Perez, who is now 24, attended Sturgis Public School District for 12 years. During that time the school district either failed to give him a sign language interpreter, or the one assigned to him was chronically absent, or the aide didn’t know sign language. His parents, who emigrated to the United States when their son was 9, relied on his school’s report cards to monitor his progress but teachers inflated his grades. It wasn’t until graduation that they learned he didn’t earn a high school diploma but only a “certificate of completion.” At that time Perez knew almost no American Sign Language and communicated through signs he had invented that no one else besides his family understood.
Perez’s parents sued the district and Michigan Department of Education under both IDEA, which mandates that schools provide students with disabilities with a “free appropriate public education,” and the Americans with Disabilities Act, which forbids discrimination against students with special needs. The district settled their IDEA claim by agreeing to send him to the Michigan School for the Deaf. But a lower court ruled that they couldn’t pursue their ADA claim in federal court until they had gone through the multi-layered administrative process and this ruling was upheld by the U.S. Court of Appeals.

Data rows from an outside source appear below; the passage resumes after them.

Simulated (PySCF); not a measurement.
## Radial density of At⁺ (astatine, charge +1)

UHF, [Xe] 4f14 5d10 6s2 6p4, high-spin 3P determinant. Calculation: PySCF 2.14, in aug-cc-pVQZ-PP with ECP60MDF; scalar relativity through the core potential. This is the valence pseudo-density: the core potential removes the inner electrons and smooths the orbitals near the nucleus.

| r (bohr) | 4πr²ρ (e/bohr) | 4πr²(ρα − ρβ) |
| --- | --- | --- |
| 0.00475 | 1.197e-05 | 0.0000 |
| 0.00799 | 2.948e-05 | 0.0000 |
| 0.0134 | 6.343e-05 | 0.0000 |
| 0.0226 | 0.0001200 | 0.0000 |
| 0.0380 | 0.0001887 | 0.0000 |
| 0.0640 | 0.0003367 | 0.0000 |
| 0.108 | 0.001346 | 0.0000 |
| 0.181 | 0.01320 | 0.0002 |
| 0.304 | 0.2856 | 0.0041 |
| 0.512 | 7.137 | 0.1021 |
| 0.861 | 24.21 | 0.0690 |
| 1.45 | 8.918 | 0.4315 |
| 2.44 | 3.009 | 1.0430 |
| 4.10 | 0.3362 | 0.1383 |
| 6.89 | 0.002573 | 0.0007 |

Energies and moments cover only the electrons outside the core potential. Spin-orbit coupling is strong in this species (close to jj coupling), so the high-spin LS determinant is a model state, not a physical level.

The Supreme Court overruled that court. Justice Neil Gorsuch said, according to the SCOTUS Blog,that the ADA claim filed by the Perez’s seeks seeks compensation for the emotional distress and lost income resulting from the school district’s failure to provide him with a qualified interpreter – “a remedy,” Gorsuch noted, “everyone before us agrees IDEA cannot supply.” While he sympathizes with school districts who want agencies with “special expertise” to deal with these sorts of claims, “that is not enough to overcome the text of the IDEA.”
The Biden Administration had urged the SCOTUS to side with Miguel Perez.